Irish consumers remain downbeat and this is likely to manifest itself in subdued spend activity and slower economic growth over the coming months


The RED C Consumer Mood experiences a very slight improvement this quarter, with a reading of -31 in April 2024, a four point increase from the previous wave in January. The mood is especially low among the “squeezed middle”, particularly: women; those aged 25-54; and middle to lower socio-economic groups.

Negative consumer sentiment appears to be driven primarily by concerns around cost-of-living and the knock-on effect this has had on discretionary disposable income. While inflation appears to have slowed considerably in recent months, prices are now at higher level than before and consumers are adjusting to a new reality of living with reduced spending power.

While the cost-of-living crisis is no longer really a “crisis” per se, price increases in the areas of motor fuel, health insurance and streaming subscriptions amongst others appear to be impacting on the overall consumer mood. Geopolitical instability in the Middle East may also be having some impact (concerns over implications this may have for energy prices).

Expected spend on discretionary areas of consumer goods, entertainment and holidays looks to remain under pressure and this is already evident in CSO data showing slower growth in retail sales. This is likely to mean weaker domestic demand and overall slower economic growth.

On the whole, the “bad news” stories over the last twelve/eighteen months that have supressed consumer sentiment (mainly around the cost-of-living) appear to have declined of late, especially with inflation coming back under control. But equally, there has not been a whole lot of “good news” stories either that would give consumer confidence a sustained lift.
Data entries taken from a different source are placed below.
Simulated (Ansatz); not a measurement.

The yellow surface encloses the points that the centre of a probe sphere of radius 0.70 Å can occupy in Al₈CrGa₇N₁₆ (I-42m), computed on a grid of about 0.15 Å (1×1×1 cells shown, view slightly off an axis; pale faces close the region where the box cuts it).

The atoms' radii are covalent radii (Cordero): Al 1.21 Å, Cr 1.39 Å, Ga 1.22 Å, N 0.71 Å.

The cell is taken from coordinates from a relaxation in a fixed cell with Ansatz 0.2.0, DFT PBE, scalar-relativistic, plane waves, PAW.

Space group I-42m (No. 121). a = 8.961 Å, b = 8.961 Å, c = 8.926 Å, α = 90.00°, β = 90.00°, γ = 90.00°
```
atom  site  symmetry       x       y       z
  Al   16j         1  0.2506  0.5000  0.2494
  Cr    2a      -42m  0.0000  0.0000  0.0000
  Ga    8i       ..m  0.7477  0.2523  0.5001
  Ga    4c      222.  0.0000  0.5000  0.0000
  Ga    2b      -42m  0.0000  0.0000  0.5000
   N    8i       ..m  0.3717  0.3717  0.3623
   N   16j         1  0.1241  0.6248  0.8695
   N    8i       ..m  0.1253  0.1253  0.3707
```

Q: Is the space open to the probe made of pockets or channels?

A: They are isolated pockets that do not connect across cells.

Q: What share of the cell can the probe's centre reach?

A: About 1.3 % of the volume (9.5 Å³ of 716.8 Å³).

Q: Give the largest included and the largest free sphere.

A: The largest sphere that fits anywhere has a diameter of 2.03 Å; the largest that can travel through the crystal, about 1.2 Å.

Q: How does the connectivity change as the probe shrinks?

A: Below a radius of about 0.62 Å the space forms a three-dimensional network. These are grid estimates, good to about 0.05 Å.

Not that the economy is at any great risk of being in trouble. If anything, it’s in pretty good health at the moment and the data on employment and unemployment supports this view. Also, consumers are likely to get a boost in the second half of the year with the ECB signalling that it will cut interest rates, which in turn will help reduce the cost of credit and be good news for homeowners. This, aligned with what is likely to be a generous budget heading into an election cycle, will help support incomes and potentially give a lift to consumer confidence heading into the autumn and winter months.